This is not a first offense, but a repetition and confirmation of an old one.
In 1992, the small backwater town of Láncara in Galicia (in northwestern Spain), where Fidel Castro’s brutish father Angel was born in 1875, officially named Fidel “Hijo Predilecto” (favorite son) and invited him to visit. The town’s mayor at the time was a socialist, which obviously fits, but the main Spanish and Galician figure in the business was Manuel Fraga, a major right-wing politician both under and after Franco, who had a soft spot for Fidel (not unlike Franco himself, who was also from Galicia). Fidel came over to pick up his honorary title in his customary costume, publicly praised his friend Fraga, and everybody had a great old time.
Now, the town’s current mayor, also a socialist, with the backing of the top political figure in Galicia (who belongs to the ostensibly right-wing Partido Popular), has officially named Raúl Castro “Hijo Adoptivo” (adopted son). The measure was put to a vote in Láncara and was approved unanimously. The mayor is trying to get Raúl (or at least another family member like his daughter Mariela) to come and visit like Fidel did previously. He also wants to turn the house (more like a shack) where Angel Castro was born into a museum (the property still belongs to the Castro family). The old homestead, by the way, bears a plaque placed on it in 1992 that reads ““Aquí nació en 1875 Ángel Castro Argiz, gallego que emigró a Cuba en donde plantó árboles que aún florecen” (Here in 1875 was born Angel Castro Argiz, a Galician who emigrated to Cuba, where he planted trees that are still flowering).

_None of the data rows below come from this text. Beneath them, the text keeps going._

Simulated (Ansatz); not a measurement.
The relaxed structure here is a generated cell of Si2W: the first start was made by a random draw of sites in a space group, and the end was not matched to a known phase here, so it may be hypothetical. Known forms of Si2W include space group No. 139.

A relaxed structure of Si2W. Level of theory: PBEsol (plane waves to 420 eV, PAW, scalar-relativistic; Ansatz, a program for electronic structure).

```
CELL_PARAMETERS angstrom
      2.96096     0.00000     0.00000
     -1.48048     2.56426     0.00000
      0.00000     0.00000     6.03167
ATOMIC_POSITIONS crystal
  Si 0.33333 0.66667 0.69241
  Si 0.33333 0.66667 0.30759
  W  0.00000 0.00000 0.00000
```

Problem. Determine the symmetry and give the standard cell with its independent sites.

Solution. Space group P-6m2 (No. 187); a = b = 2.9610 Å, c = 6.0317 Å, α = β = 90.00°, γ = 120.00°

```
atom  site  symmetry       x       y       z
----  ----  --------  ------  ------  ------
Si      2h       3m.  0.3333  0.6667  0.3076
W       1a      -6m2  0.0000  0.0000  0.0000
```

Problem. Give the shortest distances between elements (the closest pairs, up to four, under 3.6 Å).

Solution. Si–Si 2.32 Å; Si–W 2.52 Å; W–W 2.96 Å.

The only glimmer of respectability or decency in all of this is that the mayor openly admits it is a ploy calculated to drum up tourism to Láncara, which is facing hard times economically. He also claims not to share the ideology of the Castro regime. In other words, presumably this is nothing political, just business.
I suppose this distinctly distasteful, not to say contemptible, incident is ultimately inconsequential, certainly in and of itself. However, it is quite representative of a much bigger and far more serious problem, not to say scandal: the longstanding collaboration of Spain, Cuba’s “mother,” with the totalitarian Castro tyranny and its enabling thereof. The fact that such collusion actually has a “sentimental” component along with the obvious profit motive makes it even more repugnant.
There’s absolutely nothing new or unusual here, not just for Spain but for the world in general, which makes such amoral and tawdry opportunism even more depressing. Needless to say, the mayor in question knows he can get away with this easily enough, whereas it is highly unlikely that he would have gone for something truly risky PC-wise. Alas, that’s always been a major part of the Cuba problem: it’s too safe to dance with the devil.
Postscript: In 2005, while still the No. 2 figure in Cuba, Raúl Castro visited Láncara with his son Alejandro and the goonish grandson that serves as his bodyguard. When the recently proposed honorary title of “Adopted Son” for Raúl was brought to a vote before the municipal council of Láncara (population less than 3000) by its socialist mayor, even the supposed opposition members (belonging to the Partido Popular) approved it. There was some lip service on the side to the effect that this did not constitute approval of the Castro regime, but at best these people have things very conveniently compartmentalized: this is first and foremost about promoting revenues from tourism, and the nature of the honoree is a separate and effectively irrelevant matter. It’s not moral relativism; it’s simply amoral opportunism.